Permutation Test – How to Use Permutation Test for F-Statistics in OLS?

hypothesis testingpermutation-test

Can anyone explain to me that what is the point of performing a permutation test?

For example, in the OLS analysis, we fit $X\beta$ to $Y_i$,for the permutation test, we let $\tau$ be a permutation of {1,…,n}, and then fit $X_i\beta$ to permuted responses $Y_τ(i)$. We do this repeatedly, for permutations $\tau_1,…,\tau_N$, for say N = 4000. Now we see where the original observed F statistic $F_{obs}$ falls among the 4000 permutation F-test values.
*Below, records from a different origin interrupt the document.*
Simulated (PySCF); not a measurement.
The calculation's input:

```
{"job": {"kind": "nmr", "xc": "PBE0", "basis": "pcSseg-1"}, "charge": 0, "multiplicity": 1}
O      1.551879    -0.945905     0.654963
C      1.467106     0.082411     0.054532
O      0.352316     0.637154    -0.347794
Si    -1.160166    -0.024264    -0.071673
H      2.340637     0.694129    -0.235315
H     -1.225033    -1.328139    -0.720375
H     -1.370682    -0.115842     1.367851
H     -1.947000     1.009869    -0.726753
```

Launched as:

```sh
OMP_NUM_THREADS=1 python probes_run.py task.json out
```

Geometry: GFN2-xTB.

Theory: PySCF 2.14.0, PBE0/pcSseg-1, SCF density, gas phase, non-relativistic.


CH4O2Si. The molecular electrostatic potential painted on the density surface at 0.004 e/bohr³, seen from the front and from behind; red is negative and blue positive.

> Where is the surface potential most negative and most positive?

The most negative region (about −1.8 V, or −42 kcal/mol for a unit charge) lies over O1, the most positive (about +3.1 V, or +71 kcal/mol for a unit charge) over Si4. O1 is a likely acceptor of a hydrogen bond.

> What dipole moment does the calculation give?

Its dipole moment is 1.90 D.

What is the point of doing that? And what are the theoretical reasonings for permutation test?

Best Answer

If none the $x$-variables relate to the mean response, then the $y$'s are a set of observations from distributions with the same expectation $E(y|X)=\mu_Y$.

The idea of a permutation test is that if we further assume that the distributions are the same (since for a permutation test to work the variables from which the observations being permuted are drawn would need to be exchangeable), the labels "$i$" and "$j$" don't carry any information (i.e. associating $y_i$ with the vector $X_i$ doesn't tell you any more than placing it with $X_j$) -- the labels on the $y$'s are arbitrary

So if they're arbitrary, permuting the y's should not change the distribution of the test statistic.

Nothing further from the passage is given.